By Jack Kim
SEOUL (Reuters) - North Korea shows no sign of giving up its pursuit of nuclear weapons and remains a threat to the South, the top U.S. military official said Thursday, urging China to lean on its ally to exercise restraint.
"North Korea shows no signs of relenting in pursuit of its nuclear capabilities, and I'm not convinced that they won't provoke again," Admiral Mike Mullen, chairman of the U.S. Joint Chiefs of Staff, told reporters during a visit to the South.
"I've said for a long time that the only thing predictable about North Korea is their unpredictability."
Mullen attended the change of command of about 30,000 U.S. troops stationed in the South to General James Thurman from outgoing commander General Walter Sharp.
"(The) expectation at least from my perspective, that unless the leadership in the North is deterred, they will continue to do that," Mullen said, referring to the sinking of a South Korean navy ship and the bombing of an island last year.
Mullen, who was in Beijing earlier, said that Chinese military leaders agreed it was important to maintain stability in North Korea. Most experts and officials believe the North Korean regime is not at risk of collapse.

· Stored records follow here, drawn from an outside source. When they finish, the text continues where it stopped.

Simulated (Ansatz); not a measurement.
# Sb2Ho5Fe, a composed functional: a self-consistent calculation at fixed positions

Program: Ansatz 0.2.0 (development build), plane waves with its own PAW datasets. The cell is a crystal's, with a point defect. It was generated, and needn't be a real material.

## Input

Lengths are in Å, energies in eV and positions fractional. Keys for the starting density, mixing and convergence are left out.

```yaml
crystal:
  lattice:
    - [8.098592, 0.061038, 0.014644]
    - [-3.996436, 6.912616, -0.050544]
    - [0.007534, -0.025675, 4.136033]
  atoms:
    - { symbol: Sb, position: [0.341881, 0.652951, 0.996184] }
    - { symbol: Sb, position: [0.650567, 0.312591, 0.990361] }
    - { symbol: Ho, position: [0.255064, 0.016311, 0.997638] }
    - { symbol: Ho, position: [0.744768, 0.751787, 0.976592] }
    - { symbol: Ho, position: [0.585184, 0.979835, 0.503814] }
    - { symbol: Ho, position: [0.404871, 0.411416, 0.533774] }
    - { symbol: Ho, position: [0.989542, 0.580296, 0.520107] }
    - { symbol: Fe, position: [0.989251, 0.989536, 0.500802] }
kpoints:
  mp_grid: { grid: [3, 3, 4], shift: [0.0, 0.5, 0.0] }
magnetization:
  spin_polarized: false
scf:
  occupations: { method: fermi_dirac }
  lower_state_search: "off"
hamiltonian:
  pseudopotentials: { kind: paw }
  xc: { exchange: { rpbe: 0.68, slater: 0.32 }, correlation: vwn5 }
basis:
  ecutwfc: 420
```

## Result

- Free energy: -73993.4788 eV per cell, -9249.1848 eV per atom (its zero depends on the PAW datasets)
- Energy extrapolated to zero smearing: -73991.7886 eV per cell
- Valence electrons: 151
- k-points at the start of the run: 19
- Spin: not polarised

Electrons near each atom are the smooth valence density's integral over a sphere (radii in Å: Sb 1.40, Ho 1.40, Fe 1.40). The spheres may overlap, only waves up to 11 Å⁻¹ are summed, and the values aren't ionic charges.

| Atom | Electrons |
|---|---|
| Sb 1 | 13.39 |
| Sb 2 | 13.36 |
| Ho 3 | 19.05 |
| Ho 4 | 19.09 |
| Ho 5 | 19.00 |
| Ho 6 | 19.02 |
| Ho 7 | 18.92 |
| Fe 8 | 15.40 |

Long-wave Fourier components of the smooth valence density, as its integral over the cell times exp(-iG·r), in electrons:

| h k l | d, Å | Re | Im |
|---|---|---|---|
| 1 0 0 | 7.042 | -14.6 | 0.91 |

But they say there are signs of discontent as the North tries to continue dynastic rule by working on succession of power from current leader Kim Jong-il to his youngest known son, Jong-un.
Mullen said the North's aggressive behavior toward South Korea may be linked to the succession process underway in Pyongyang.
"We have a sense of urgency to essentially work on planning to deter the North from further provocations. Whether they will be deterred or not, that's to be seen."